Some of New York’s old village names survive today: think Chelsea, Yorkville, New Utrecht, and Gravesend. Others get unceremoniously wiped off the map, with not even a train station bearing the old name.
That’s what happened to Harsenville. In the late 1700 and 1800s, this little hamlet spanned 68th Street to 81st Street between Central Park West and the Hudson River. It got its name from Jacob Harsen, a farmer who settled there in 1763.
This is his house below, at today’s Tenth Avenue and 70th Street, in an 1888 New-York Historical Society photograph.
Other farm families followed, and soon, a real town formed. Harsenville Road went through what is now Central Park; schools, churches, and shops opened.

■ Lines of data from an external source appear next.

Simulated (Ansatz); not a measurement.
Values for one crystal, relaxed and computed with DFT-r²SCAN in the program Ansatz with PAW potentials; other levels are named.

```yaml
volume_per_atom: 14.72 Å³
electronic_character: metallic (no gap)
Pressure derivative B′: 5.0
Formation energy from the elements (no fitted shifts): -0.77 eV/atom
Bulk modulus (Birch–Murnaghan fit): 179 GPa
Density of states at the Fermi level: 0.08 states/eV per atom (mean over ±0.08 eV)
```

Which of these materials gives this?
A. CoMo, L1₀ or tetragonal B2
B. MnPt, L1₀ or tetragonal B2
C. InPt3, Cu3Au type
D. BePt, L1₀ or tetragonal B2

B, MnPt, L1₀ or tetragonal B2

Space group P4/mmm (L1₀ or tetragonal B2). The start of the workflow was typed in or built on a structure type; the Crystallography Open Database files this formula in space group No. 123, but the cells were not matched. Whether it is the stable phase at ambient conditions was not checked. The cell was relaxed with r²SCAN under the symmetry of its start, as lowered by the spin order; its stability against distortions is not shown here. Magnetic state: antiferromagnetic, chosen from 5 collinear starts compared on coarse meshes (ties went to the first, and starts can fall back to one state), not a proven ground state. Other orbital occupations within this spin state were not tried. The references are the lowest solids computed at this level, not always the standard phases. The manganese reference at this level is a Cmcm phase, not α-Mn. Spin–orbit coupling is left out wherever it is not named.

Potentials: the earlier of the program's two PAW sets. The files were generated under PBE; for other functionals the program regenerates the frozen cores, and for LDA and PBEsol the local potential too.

By 1911, however, Harsenville was kaput, reports a 1911 New York Times piece on old-timers reminiscing about their ‘hood. The blocks of brand-new brownstones and apartment houses were soon to be known collectively as the Upper West Side.
Interestingly, one new condo building on West 72nd Street capitalizes on the Upper West Side’s small-town history: The developers named it Harsen House.
Tags: Chelsea, Harsenville, Jacob Harsen. Gravesend, New Utrecht, New York City neighborhoods wiped off the map, Upper West Side neighborhoods, Yorkville

August 23, 2009 at 4:10 am |
super! my favorite of all olde-new york topics. another lost name is carmanville, further up the west side from harsenville.
http://books.google.com/books?id=TqArAAAAYAAJ&pg=PA82&lpg=PA82&dq=carmanville+manhattan&source=bl&ots=xEWwexirbA&sig=3ACUYEyTczFmxwAUWE4z8KUTk-w&hl=en&ei=7r-QStzVJs6RlAe-_N26DA&sa=X&oi=book_result&ct=result&resnum=7#v=onepage&q=carmanville%20manhattan&f=false
August 23, 2009 at 5:05 am |
Carmanville, I’d never heard of it before–thanks for the link! Other wiped-off-the-map villages are Ravenswood and Blissville in Queens, though there are still some scattered remnants of these hamlets here and there.
August 23, 2009 at 6:55 pm |
i was in what was blissville earlier this summer, after visiting my father’s grave in calvary. the name survives at least in the bliss yards of the LIRR, located right there.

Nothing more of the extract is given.